Manager Davey Johnson has an early season philosophy of not riding his starters too long in games. His reasoning includes wanting the rotation to be fresher as the season goes on, the ability to get the starters ramped up as each start passes and protection for the bullpen after some shaky outings to start the season.
But if the starter can pitch well enough into the late innings and keep his pitch count down, Johnson will go with you, especially if in the past the starter has shown the ability to pitch into the seventh, eighth and even ninth frames.
Left-hander Gio Gonzalez showed that ability last year to go the distance. Two of his three career complete games came last season for the Nationals.
Right-hander Jordan Zimmermann had a streak last season of 21 consecutive games of going at least six innings, and nine starts into at least the seventh inning.
Right-hander Dan Haren had 16 complete games in his career before he arrived in D.C. He also had five total complete games in his last two seasons.
On Thursday, Gonzalez tossed eight innings, and was so good that Johnson let him complete eight even with 112 innings.
On Friday, Johnson watched as Zimmermann put on a show. Spinning nine innings, allowing just one base hit by Xavier Paul in the third innings, Zimmermann walked one, struck out four, all on just 91 pitches.
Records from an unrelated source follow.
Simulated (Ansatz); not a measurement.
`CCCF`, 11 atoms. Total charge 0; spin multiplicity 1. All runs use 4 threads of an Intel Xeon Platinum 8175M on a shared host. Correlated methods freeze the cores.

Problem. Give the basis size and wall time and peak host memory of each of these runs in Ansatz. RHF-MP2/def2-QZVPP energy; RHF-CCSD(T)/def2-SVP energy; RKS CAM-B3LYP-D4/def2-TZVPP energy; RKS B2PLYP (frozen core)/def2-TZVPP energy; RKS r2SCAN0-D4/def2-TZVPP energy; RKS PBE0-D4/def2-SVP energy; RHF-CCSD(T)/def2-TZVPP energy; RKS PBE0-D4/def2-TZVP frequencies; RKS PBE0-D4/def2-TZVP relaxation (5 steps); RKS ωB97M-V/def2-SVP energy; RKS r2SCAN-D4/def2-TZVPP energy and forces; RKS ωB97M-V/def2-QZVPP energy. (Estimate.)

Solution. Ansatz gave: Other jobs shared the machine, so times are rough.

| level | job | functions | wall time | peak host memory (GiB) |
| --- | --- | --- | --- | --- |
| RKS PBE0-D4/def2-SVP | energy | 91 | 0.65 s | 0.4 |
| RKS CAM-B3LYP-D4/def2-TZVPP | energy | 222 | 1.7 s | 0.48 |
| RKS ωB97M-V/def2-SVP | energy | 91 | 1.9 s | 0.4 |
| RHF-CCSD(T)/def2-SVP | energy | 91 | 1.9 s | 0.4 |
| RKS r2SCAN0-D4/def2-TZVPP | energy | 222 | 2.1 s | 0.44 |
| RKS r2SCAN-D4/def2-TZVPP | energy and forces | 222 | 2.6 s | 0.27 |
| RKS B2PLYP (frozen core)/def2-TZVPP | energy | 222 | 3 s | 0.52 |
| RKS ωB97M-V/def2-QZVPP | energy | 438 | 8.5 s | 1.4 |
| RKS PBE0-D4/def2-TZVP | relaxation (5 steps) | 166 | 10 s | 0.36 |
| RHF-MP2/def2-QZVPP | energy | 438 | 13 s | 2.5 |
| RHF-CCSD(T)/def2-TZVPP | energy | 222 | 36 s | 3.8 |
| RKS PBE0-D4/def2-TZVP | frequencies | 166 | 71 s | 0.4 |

Catcher Kurt Suzuki said the pitching staff notices that Johnson will let his guys fight. Johnson has their best long term interest in mind as well, and the combination of a roughed up bullpen might also have contributed to having Gonzalez and Zimmermann go extra late in the week. But when Johnson gave the ball to Zimmermann to start the ninth on Friday, Suzuki said there was a rush of adrenalin as they headed out to their spots.
"That says a lot for the pitcher's confidence," Suzuki said. "Knowing your manager has your back with the opportunity to bring in your closer in (Rafael) Soriano, who is one of the best in the game, to leave your starter in and throw a complete game shutout. I think for the pitching staff, they really respect that. I think that is why Johnson has so much respect from us because he has your back, he lets you go and work it out."
Even in Saturday's 6-3 win for Haren, six innings must have felt like eight after what he went through his last few outings. Johnson knows Haren can go the distance as well, he just wants to get him going at a measured pace. After all, it is still April.